Very Few Scientists. Few scientists are actually involved in writing the materials, perhaps a few dozen. Usually there is one real leader, a Chair or Co-Chair and 2 or 3 titular co-chairs that often are present to provide balance for the developing nations. Because of skill or language barriers they may not be greatly involved. Lead Authors are usually involved in just one piece of the section or chapter. These few people, depending on the breadth of the chapter, prepare the first and subsequent drafts and the Executive Summary that feeds into the SPM, long before the draft chapters have been through national reviews. Even here, the Co-Chairs decide which inputs are to be accepted, or make recommendations that usually are sustained, during plenary sessions. Yes, thousands of scientists review the IPCC documents, but usually only those parts that impinge on their own expertise, which is usually quite narrow.
Overstatement of Risks and Impacts. We know from the paleo record that the Earth routinely goes through climate swings greater than IPCC projects, yet IPCC does not go far enough in correcting overstatements in its own documents and in those of the press. There will be winners and losers, but always we hear only of the losses. Balance is missing. Things will be different, but not necessarily worse. For example, sea level rise has been happening since the end of the last ice age, and there is little evidence of any significant acceleration, yet most people believe that global warming will flood all coastal areas. The areas may flood, just as Georges Bank is now deep beneath the Atlantic, if this unusually long period in between ice ages continues and we see warmth as great as the last interglacial, but flooding won't be caused by human-derived warming, although it may contribute. Another example is the great numbers of reports about Antarctica warming, yet the latest IPCC document shows that there is no evidence of any change in temperature or ice coverage.

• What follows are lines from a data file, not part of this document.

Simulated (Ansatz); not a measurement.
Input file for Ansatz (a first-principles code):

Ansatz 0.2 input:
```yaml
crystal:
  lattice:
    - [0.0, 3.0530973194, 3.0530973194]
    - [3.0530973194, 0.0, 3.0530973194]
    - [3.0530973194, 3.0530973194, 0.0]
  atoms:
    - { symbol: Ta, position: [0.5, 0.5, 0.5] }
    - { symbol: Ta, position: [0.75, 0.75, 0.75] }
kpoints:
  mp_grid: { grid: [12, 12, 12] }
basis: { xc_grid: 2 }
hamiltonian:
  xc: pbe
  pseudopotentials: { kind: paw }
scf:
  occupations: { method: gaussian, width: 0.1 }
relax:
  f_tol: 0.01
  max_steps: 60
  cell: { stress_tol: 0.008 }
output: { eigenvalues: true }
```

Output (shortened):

Too Many People are Excluded or Their Input not Valued. This includes astronomers and geologists. Some times the exclusion is real or just perceived. Over time this tends to make the inside group of IPCC scientists more uniform in their beliefs while adding to the anti-IPCC consensus.
Pressure is Placed on People Who Disagree with the IPCC Majority. This is evidenced by the attempted removal of at least 4 US state climatologists whose Governors have decided that conformance to the consensus view is required. The Policy Statement of their Association states that the natural variability in the climate system is very strong, that we lack the ability to predict greater than about 10 years into the future, and it is essential to collect data necessary to know if the climate is changing.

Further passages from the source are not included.